You work for a bank. You have a labelled dataset that contains information on already granted loan application and whether these applications have been defaulted. You have been asked to train a model to predict default rates for credit applicants.
What should you do?
A. Increase the size of the dataset by collecting additional data.
B. Train a linear regression to predict a credit default risk score.
C. Remove the bias from the data and collect applications that have been declined loans.

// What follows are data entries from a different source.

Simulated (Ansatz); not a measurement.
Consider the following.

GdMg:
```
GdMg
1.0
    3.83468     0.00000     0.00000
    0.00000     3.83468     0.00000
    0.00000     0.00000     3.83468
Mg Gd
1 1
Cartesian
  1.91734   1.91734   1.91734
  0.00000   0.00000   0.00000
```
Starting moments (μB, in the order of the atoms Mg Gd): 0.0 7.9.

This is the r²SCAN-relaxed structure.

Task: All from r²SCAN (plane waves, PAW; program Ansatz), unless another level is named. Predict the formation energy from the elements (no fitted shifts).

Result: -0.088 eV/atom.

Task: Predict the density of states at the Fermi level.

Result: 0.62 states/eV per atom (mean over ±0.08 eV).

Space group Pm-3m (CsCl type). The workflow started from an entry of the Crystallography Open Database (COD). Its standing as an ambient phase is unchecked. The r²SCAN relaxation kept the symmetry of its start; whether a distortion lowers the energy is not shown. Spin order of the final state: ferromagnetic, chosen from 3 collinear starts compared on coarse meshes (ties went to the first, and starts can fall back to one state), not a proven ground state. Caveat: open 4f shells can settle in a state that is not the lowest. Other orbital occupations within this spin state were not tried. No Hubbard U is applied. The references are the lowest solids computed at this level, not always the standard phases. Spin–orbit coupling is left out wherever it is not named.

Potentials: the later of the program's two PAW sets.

D. Match loan applicants with their social profiles to enable feature engineering.
Answer should be D
B is a classic malpractice for a junior data scientist:
https://thestatsgeek.com/2015/01/17/why-shouldnt-i-use-linear-regression-if-my-outcome-is-binary/
Answer should be D
B is a classic malpractice for a junior data scientist:
https://medium.com/analytics-vidhya/insiders-view-on-logistic-regression-and-how-do-we-deploy-regression-model-in-gcp-as-batch-c62a64563210
Answer is B.
You have to work with what data you have. So A & D are incorrect.
C is an optimization, not a solution.
You can use a linear regression model to predict the probability score that a loan will be default (unpaid) using the historical data.
A and B dont make sense.
C doesnt either, ¿What should we do with the applications? 🙂
D looks correct, in order to find new features for the model.